Understanding Soil Expansivity Classes: S, M and H

Why Soil Classification Matters for Underground Infrastructure

When installing underground tanks, pipelines or structures, the type of soil surrounding the installation plays a critical role in long-term performance. One of the key factors engineers assess is soil expansivity — the tendency of soil to shrink when dry and swell when wet.

In New Zealand, soils are commonly classified into expansivity classes S, M and H, which indicate how much ground movement can be expected due to moisture changes.

Understanding these classes is essential when designing stormwater systems, detention tanks, and other buried infrastructure.

What Is Soil Expansivity?

Expansive soils contain clay minerals that absorb water and expand, then shrink as they dry. This continuous movement can place stress on buried structures, foundations and pavements.

Ground movement caused by expansive soils can lead to:

• Settlement or heave
• Structural deformation
• Pipe misalignment
• Cracking in concrete surfaces
• Long-term maintenance issues

For underground tanks, this movement can affect both structural integrity and hydraulic performance.

Soil Expansivity Classes Explained

Class S — Slightly Expansive

Class S soils experience minimal shrink–swell movement and are generally considered low risk for ground movement.

Characteristics:

• Stable ground conditions
• Minor volume change with moisture variation
• Often sandy or low-clay soils

Implications for construction:

• Standard installation practices typically sufficient
• Lower risk of structural stress on buried assets
• Still requires proper compaction and drainage design

Class S soils are generally the easiest conditions for underground installations.

Class M — Moderately Expansive

Class M soils exhibit moderate shrink–swell behaviour and require careful consideration during design and installation.

Characteristics:

• Noticeable ground movement with seasonal moisture changes
• Common in clay-rich soils
• Increased risk of settlement or heave

Implications for construction:

• Engineered bedding and backfill may be required
• Structural design must account for ground movement
• Drainage management becomes more critical

Many residential development sites fall into this category.

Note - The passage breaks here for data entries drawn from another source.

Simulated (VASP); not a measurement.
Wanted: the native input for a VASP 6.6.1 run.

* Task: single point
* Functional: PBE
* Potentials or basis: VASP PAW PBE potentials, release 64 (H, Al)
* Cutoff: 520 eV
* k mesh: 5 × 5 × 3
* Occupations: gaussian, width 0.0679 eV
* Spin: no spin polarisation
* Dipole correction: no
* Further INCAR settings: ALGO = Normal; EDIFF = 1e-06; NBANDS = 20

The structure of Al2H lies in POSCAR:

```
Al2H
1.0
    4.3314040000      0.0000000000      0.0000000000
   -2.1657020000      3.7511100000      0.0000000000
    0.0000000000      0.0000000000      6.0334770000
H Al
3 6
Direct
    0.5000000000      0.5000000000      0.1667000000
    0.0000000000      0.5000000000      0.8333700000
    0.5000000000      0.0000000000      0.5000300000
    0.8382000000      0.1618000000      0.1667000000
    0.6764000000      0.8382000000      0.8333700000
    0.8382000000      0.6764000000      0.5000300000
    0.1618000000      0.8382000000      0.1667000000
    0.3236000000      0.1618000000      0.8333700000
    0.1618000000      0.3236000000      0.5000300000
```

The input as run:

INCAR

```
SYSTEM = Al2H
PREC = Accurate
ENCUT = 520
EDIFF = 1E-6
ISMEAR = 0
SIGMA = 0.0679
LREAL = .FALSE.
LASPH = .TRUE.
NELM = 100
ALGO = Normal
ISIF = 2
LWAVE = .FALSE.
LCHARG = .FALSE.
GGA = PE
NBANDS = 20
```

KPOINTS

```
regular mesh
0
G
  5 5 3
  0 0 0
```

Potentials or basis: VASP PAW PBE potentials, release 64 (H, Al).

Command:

Class H — Highly Expansive

Class H soils undergo significant shrink–swell movement and pose the greatest risk to underground structures.

Characteristics:

• Large volume changes between wet and dry conditions
• High clay content
• Potential for severe ground movement

Implications for construction:

• Detailed geotechnical assessment is essential
• Engineered installation methods are required
• Increased risk of structural damage if not properly designed
• May influence tank selection, burial depth and support systems

In Class H soils, inappropriate installation can lead to long-term performance issues.

Why Expansivity Matters for Stormwater Tanks

Underground stormwater systems must remain structurally stable and hydraulically functional for decades. Expansive soils can impose external forces on tanks that were not present at installation.

Key risks include:

• Distortion or deformation of tanks
• Pipe joint stress or failure
• Changes in inlet/outlet levels
• Reduced storage performance

Designing for soil conditions from the outset helps prevent costly remediation later.

Design Considerations for Expansive Soils

When installing tanks in M or H class soils, engineers typically consider:

• Appropriate bedding materials
• Controlled backfill selection and compaction
• Drainage to limit moisture variation
• Structural capacity of the tank
• Access for inspection and maintenance

The goal is to minimise soil movement effects on the buried structure.

The Role of Geotechnical Assessment

A site-specific geotechnical investigation provides the most accurate understanding of soil behaviour. This information allows designers to select appropriate installation methods and infrastructure solutions tailored to local conditions.

Ignoring soil expansivity can lead to performance issues even if all other design aspects are correct.

Building for Long-Term Performance

Soil conditions do not change after construction — but their effects accumulate over time. Infrastructure installed in expansive soils must be designed to withstand decades of seasonal movement.

Well-engineered systems account for these forces from day one, ensuring reliability, compliance and reduced maintenance throughout the asset’s life.

In Summary

Soil expansivity classes S, M and H describe the degree of ground movement expected due to moisture changes.

Understanding these classifications is essential for safe, durable underground installations — particularly for stormwater tanks and other buried infrastructure.

By matching design and installation methods to soil conditions, projects can achieve long-term performance and avoid costly failures below ground.